The PMI is a monthly survey of purchasing managers in manufacturing and combines their responses on orders, output, jobs, delivery times, and inventories into a single index. Readings above 50 indicate expanding factory activity, while those below 50 point to contraction. The index has only been above 50 once this year, in September, when it reached 50.8, which means manufacturing has effectively spent almost the entire year in decline.
The November reading is the worst since April 2020, when the PMI collapsed to 5.1 as strict lockdown rules halted most production. While current conditions are nowhere near that extreme, the comparison underlines how weak the sector has become under the strain of slow demand, high input costs, power problems, and policy uncertainty.
Most of the sub-indices weakened further in November, with new sales orders and business activity under pressure, pointing to falling demand in both the domestic economy and in export markets.
Supplier performance remains strained, suggesting that logistics and input supply issues continue to weigh on operations.
The only sub-index that showed an improvement was the employment component, which rose modestly to 46.2 from 45.1, but it remains below the 50-point level that would indicate net job creation.
The slump raises fresh concerns about the broader outlook, because manufacturing is often seen as a leading signal for short-term economic momentum. A PMI that spends month after month below 50 typically translates into weak industrial production numbers and softer GDP growth in subsequent quarters. With the index deep in negative territory again, the risk is that overall growth for 2026 could undershoot already modest expectations.
Sustained weakness in factories matters for several reasons. Manufacturing is a key source of relatively well-paid, semi-skilled jobs, and a prolonged contraction tends to limit hiring or trigger layoffs, at a time when South Africa already faces very high unemployment. Lower output also weighs on export earnings and tax revenues, eroding the state’s ability to stabilise its public finances.
A depressed PMI can also feed into business confidence, discouraging firms from committing to new investment in machinery, plants and technology. That is particularly serious given South Africa’s long-running problem of low fixed investment, which has held back productivity and long-term growth. If manufacturers cut back further on capital spending, the country’s growth ceiling could drop even lower over the medium term.
The latest reading will sharpen the focus on structural constraints that have been hurting industry for years. These include unreliable electricity supply, rising administered prices, congested ports and rail, empowerment policy provisions, threats to property rights, and a heavy regulatory and labour burden. Without progress on these fronts, economists warn that even a global upswing may not translate into a strong local industrial recovery.
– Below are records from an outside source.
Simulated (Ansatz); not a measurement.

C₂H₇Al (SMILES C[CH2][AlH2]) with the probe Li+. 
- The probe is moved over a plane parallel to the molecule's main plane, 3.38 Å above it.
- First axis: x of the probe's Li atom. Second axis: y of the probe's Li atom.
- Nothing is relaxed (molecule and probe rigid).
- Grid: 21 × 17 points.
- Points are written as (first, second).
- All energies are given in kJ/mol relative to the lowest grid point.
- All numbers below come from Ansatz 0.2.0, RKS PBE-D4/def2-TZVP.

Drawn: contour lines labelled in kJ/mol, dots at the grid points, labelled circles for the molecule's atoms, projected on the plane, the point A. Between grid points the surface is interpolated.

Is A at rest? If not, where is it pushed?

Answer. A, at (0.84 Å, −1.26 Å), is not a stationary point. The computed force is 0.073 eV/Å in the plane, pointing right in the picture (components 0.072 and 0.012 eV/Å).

Bheki Mahlobo told The Common Sense: “For now, the November PMI suggests that South Africa is heading into 2026 with a manufacturing sector under strain and a growth outlook that remains fragile. What you really see in the data is how urgent it is for the GNU to move on hard reforms that improve the competitiveness of South Africa’s business climate — the government has had a good run in shoring up sentiment and confidence but without hard reform that is not enough to lift growth.”